Deliberately crashing a program is commonly known as a "denial of service attack" and can be a vexing experience for users, though the assaults do not necessarily result in loss or theft of data.
Earlier this week, Microsoft had to release a patch for its Windows 95 and NT operating systems that protects users from such attacks. A number of Windows users complained of being knocked off Internet chat groups after being targeted by hackers wielding a program known as "WinNuke."
The latest Java bug illustrates that Sun's technology isn't immune to security vulnerabilities, though experts still regard it as safer than other technologies, such as Microsoft's ActiveX.
Today, Sun tried to put its own spin on the Java bug, telling the news media that a University of Washington team led by Brian Bershad, an associate professor of computer science and engineering at the school, would issue a press release Monday about the bug. Sun said that bug was in the "byte code verifier of the Java virtual machine (JVM), a sort of filter that assembles Java code into usable applications as it is downloaded from the Internet."
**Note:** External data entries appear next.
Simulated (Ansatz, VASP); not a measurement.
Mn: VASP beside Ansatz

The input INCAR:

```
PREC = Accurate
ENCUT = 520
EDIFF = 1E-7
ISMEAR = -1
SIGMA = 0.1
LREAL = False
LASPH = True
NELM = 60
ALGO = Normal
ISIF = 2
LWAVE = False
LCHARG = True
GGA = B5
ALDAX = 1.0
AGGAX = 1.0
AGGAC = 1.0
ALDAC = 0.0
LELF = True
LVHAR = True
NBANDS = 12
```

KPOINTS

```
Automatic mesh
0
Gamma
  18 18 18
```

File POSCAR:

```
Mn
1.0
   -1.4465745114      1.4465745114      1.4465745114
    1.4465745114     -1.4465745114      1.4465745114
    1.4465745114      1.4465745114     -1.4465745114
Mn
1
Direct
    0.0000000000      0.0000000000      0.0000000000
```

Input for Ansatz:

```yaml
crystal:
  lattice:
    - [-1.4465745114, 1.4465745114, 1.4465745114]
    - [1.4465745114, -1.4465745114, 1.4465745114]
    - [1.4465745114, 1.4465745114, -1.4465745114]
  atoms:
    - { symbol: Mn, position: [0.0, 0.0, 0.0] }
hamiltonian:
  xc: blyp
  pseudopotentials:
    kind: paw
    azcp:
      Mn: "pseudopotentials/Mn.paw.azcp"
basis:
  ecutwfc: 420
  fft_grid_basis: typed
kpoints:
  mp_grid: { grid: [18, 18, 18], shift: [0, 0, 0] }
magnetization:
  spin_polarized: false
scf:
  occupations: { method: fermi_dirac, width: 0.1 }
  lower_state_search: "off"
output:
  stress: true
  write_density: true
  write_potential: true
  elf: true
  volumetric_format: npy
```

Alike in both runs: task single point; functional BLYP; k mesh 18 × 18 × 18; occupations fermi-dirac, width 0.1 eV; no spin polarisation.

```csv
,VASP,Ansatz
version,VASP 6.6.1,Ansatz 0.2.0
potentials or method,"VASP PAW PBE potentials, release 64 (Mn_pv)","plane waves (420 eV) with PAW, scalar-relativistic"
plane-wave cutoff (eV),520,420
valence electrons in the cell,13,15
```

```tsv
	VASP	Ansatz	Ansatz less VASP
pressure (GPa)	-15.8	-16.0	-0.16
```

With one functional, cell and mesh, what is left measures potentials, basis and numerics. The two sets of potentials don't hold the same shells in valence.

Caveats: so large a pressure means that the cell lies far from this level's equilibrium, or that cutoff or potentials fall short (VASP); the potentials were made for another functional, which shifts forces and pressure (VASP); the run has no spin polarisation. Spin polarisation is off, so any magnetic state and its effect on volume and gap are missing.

According to Sun, the verifier has a bug that could allow a hacker to send malicious code from a Web site to a user that would crash the JVM, causing a Java program to shut down unexpectedly.
The University of Washington researchers could not be reached for comment.
Sun said that it has been briefed by the University of Washington team and that it has created a fix for the bug that will ship to Java licensees immediately. Sun will also ship the fix with a new version of the Java Development Kit, version 1.1.2, due the week of May 26.
Sun said it will post more information on the new bug on its security Web site tonight.